TEI Data Processing Overview

All outputs generated from TEI source files are created by our TEI Data Processing pipeline (https://github.com/cambridge-collection/cudl-data-processing-xslt).

The pipeline is dockerised. It can be run in an AWS lambda, locally or within a CI/CD system. It uses Apache Ant (https://ant.apache.org/) to run the necessary XSLT transforms to create the output files.

Overview of the phases of the data build

The build contains three phases:

The TEI Data Processing Pipeline

Paginate the TEI source file and generate TEI P5 XML and HTML files for every page that contains significant content.
Consolidate and process the metadata into an XML file encoded according to the https://www.w3.org/TR/xpath-functions-3/#schema-for-json schema.
Generate derivative data views from the consolidated data file.

The default build runs all three phases on the specified TEI file. It is also possible to call each phase independently, provided the necessary cached data files are available.

Pagination of the TEI Source file

The pagination process creates TEI P5 XML and html files for every page that contains significant content (i.e. textual content or certain significant empty elements, like <figure/>, <g/>, <gap/> that produce output intended for the reader). This ensures that only pages that contain content visible to the end user will be generated.

The TEI P5 page XML files are cached so that they can be made available for end users. They can also be used when updating the html view of the documents so that every item in the collection does not need to be processed in its entirety.

Consolidation of the Metadata

There are often many different ways to record the same information in TEI. This can make maintaining pipelines that generate multiple outputs from them challenging to maintain.

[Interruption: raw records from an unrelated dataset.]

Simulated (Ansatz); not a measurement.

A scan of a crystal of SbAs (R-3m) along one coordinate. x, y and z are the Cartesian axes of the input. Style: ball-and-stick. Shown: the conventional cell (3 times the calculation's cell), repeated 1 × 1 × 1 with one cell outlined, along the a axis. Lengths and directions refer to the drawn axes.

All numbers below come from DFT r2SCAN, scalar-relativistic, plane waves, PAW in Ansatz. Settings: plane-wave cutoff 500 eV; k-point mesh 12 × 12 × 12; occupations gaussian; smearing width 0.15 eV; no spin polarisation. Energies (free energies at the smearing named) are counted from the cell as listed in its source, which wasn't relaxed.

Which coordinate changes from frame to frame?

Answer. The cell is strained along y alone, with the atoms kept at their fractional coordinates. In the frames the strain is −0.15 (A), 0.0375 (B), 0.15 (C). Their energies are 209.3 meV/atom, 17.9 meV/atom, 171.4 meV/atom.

It can either result in either repeated code fragments that become progressively harder to keep up to date or in the creation of a standardised library of functions/templates to generate the data.

CDCP aims to manage this complexity in two ways. The creation of centralised library for accessing and processing all data makes it easier to ensure that any changes required to reflect new TEI coding styles or improve the output are consolidated in one place.

While a centralised library can help prevent the rise of scissors and paste code, it still poses several challenges when operating at scale over hundreds of thousands of items. Some processes, such as the one that determines whether a page contains content or not, take an appreciable amount of resources to run. Many of these actions would need to be performed for each output file. While the cost/time implications of doing so aren’t onerous when processing a single document, they are appreciable when run on more complex materials or larger batches of files.

CDCP’s TEI Data Processing pipeline remedies these issues by operating on the principle that raw data should be processed as few times as possible. It generates a XML file, encoded according to the W3C schema for representing JSON, that consolidates all the processed metadata, and page transcriptions and translations for each item in our collection. These consolidated XML files contain the cleaned data necessary to generate all derivative views for our core outputs quickly and efficiently.

Generation of derivative views for downstream services

The final phase of the process generates the derivative views of the data used by other services within the CDCP ecosystem, like the json that is indexed by SOLR (our search engine) or used by the viewer. Cambridge’s build creates an additional JSON file for use by the pipeline that ingests CDL TEI transcriptions into our Data Preservation system.

The XSLT files required to generate these outputs are small, ranging from 800 bytes to 11K, and do not require any costly data analysis/processing.

Copy Output to user-specified locations

The outputs created by this pipeline are released once the pipeline’s core actions have been successfully completed. This prevents spurious build artefacts from entering CDCP when some part of the process fails.

The chief outputs for each item are:

Consolidated Metadata XML file
TEI P5 XML and HTML files for each page with significant content. If a document does not contain any pages with significant content, no TEI or HTML files will be generated
Custom JSON containing the metadata, collection information, transcription and translations for indexing by SOLR
JSON required for the CDCP Viewer
JSON required by Cambridge University Library’s Digital Preservation pipeline.